MGM Resorts International has completed its acquisition of The Cosmopolitan in Las Vegas, Nevada from private equity giant Blackstone for an initial cash consideration of $1.63bn (£1.30bn/€1.54bn).
Under the agreement, brokered in September of last year, MGM will own the operations of the property. Cherng Family Trust, Stonepeak Partners and Blackstone Real Estate Income Trust (BREIT) will own the real estate assets of the property itself.

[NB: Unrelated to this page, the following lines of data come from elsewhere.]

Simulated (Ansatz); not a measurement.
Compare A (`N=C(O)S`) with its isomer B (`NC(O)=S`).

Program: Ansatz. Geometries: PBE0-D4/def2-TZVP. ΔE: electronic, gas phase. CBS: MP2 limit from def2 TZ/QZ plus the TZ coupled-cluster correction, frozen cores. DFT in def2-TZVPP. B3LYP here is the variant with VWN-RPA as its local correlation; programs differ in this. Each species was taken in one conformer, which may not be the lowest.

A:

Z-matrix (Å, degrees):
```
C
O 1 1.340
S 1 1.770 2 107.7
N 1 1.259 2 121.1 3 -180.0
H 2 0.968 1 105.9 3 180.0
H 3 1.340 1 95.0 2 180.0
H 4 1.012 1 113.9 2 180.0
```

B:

MGM will lease the property from its new owners for 30 years, with three 10-year renewal options. It will pay an initial $200m per year in rent, with this total then increasing at between 2% and 3% per year, depending on inflation rates, placing the overall value of the deal at approximately $5.65bn.
Opened in December 2010, The Cosmopolitan has a 110,000sq ft casino, a hotel with 3,033 rooms, 26 food and beverage offerings, a 3,200-seat theatre and 36,000sq ft of leased retail space,
“This is a big moment for our company and for the Las Vegas Strip,” MGM president and chief executive Bill Hornbuckle said. “The Cosmopolitan of Las Vegas has already established itself as one of the Strip’s premier resorts with an iconic brand, well-curated experiences and a loyal customer base.
“We’re also thrilled to have the talented group of CoStars from The Cosmopolitan joining the MGM Resorts family. We look forward to improving upon The Cosmopolitan’s already strong results by offering their customers access to the extensive and exclusive amenities and other benefits only MGM Resorts can provide.”
The purchase comes after MGM Resorts earlier this month also agreed to acquire online gambling operator LeoVegas for approximately $607.0m.
MGM will pay SEK61 per share to acquire all of LeoVegas’ share capital, which LeoVegas noted was a premium of 44% compared to LeoVegas’ closing share price on 29 April. The operator said it will finance the deal through its existing cash reserves.
The LeoVegas board unanimously recommended the offer.